Presentation of the final results of the study can be accompanied by the animations produced as an output of the model runs.

Project Deliverables

Clear project deliverables should be listed at the end of each task in the scope of work. Deliverables should include all meetings, project status reports, data to be compiled and delivered, models to be delivered, and reports including the number of copies.

Project Schedule

The project schedule should identify the expected duration of the overall project as well as the expected duration of individual interim tasks. The schedule should also provide milestones, meetings, and presentations.

Labor-Hour and Cost Estimate

In preparation for the RFP, the agency should consider developing a labor-hour and cost estimate for the project so adequate resources can be allocated to meet the project requirements. The estimate should contain enough detail not only to communicate the dollar value expenditure allocated for consulting services, but also the resources that will be needed by the agency to conduct and manage the project.

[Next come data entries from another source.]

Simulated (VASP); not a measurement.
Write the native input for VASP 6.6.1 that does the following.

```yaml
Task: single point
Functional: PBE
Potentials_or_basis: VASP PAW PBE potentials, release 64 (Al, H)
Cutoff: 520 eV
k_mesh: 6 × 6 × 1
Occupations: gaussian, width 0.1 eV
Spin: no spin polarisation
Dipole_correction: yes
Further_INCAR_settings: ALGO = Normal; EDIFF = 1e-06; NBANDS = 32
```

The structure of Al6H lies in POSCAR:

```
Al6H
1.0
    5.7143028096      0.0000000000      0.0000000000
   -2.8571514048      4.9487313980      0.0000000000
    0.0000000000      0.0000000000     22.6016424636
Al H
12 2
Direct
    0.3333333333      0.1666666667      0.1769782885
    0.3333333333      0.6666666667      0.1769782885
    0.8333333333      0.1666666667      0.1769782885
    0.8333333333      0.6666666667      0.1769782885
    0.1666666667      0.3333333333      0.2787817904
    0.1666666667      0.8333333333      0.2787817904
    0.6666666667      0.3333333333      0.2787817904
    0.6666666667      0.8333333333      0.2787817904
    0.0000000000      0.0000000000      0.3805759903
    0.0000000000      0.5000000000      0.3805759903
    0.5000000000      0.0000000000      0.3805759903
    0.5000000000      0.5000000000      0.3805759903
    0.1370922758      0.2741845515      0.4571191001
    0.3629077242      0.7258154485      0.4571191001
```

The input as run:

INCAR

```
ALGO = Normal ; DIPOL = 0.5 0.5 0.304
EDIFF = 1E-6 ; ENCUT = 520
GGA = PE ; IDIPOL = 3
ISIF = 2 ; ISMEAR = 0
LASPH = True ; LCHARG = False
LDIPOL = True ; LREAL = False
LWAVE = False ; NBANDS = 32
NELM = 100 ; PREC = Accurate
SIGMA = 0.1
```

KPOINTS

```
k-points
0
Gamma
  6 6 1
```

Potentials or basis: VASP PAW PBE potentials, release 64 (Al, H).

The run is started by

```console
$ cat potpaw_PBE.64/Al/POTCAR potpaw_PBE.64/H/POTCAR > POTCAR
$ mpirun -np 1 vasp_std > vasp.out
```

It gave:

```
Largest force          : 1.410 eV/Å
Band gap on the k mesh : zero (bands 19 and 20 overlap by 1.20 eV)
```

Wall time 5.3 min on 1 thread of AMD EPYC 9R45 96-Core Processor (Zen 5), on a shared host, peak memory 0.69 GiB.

SAMPLE MICROSIMULATION SOLICITATION TEMPLATE OUTLINE

This section provides a sample microsimulation solicitation template outline.

1. RFP Cover Page
   • Agency title.
   • Project title.
   • Dated cover letter. Provide a cover letter inviting the contractor firms to propose on the RFP.
     
     
2. Introduction/Overview
   • Project description and purpose. Name the agency/agencies that will overlook the project. Provide a detailed description of the project and its purpose.
     
     
3. Submittal Information
   • Contact. Provide the project manager’s and contracts officer’s names, telephone numbers, e‑mail addresses, and mailing addresses.
   • Key action dates. Provide dates for the pre-bid meeting, questions deadline, proposal deadline, interview, and decision.
   • Proposal format and content. Provide the sections and format for the proposal.
     
     
4. Scope of Work
   • Project definition and requirements.
     • Study area. Define the spatial extent of the study area, including intersections, highways, and corridors.
     • Analysis time period. Define the analysis period and simulation period. For example, while the project analysis might be for the morning and afternoon 3-h peak periods of congestion, the simulation period used must provide for warm-up/initializing traffic and for processing residual queues resulting from the peak hour. The analysis time period must cover the full temporal extent of queues in the baseline and future years of analysis.
     • Scenario definition (morning, afternoon, baseline, future year, etc.). Provide the time periods and scenarios that should be processed for the project. Scenarios should include geometric and operational alternatives to be analyzed and whether they are to be analyzed independently or in packages.
     • Simulation runs per scenario. Provide/reference the methodology to determine the number of model runs for each scenario that the contractor must simulate.
     • Modal impacts. Provide travel modes that must be evaluated for the project. Examples include single-occupancy vehicle, HOV, bus, light rail, truck, etc.
     • Performance measures. Define the performance measures to be produced by the analysis. Typical performance measures include speed, travel time, reliability of travel time, volume, travel distance, vehicle miles traveled per passenger miles traveled, vehicle hours traveled per passenger hours traveled, delay, queue lengths, number of stops, crashes and their duration, emissions, fuel consumption, and benefit/‌cost. These should be produced for the whole study area and analysis period by facility type, region, mode, and scenario.
       
       
   • Work task description.
     • Project management.
     • Data collection.
     • Base model development and calibration criteria and requirements.
     • Future year forecast and future baseline scenario.
     • Alternatives analysis.
     • Deliverables (report and presentations).
       
       
   • Project budget and schedule. Provide the total budget and schedule for the project. RFPs should be submitted with a proposed budget for each task by person, including hourly labor rates, overhead, fee, and direct expenses. RFPs should include a detailed schedule outlining tasks, subtasks, milestones, deliverables, and meetings.
     
     
5. Evaluation Criteria
   • Qualifications of project manager, including experience/expertise.
   • Management approach and quality assurance process.
   • Project team qualifications.
     • Staff expertise. Demonstrated ability based on firm’s and team’s experience to conduct the work.
     • Staff resources. Depth and breadth of staff resources.
     • Location familiarity. Familiarity of key staff with study area travel and congestion patterns, as well as agencies and organizations involved with transportation in the region.
     • Presentation skills. Ability to convey results of analyses in written form and present findings that are understandable to nontechnical audiences.
       
       
6. Contract Requirements
   • Disadvantaged business enterprise policy.
   • Insurance requirements.
   • Selection dispute. Provide a description of criteria, process, and date that a proposer must follow for disputing the selection.
     
     
7. Addendums

THE ANALYSIS PLAN

Developing an analysis plan is an important first step in any transportation analysis project. This section discusses developing an analysis plan.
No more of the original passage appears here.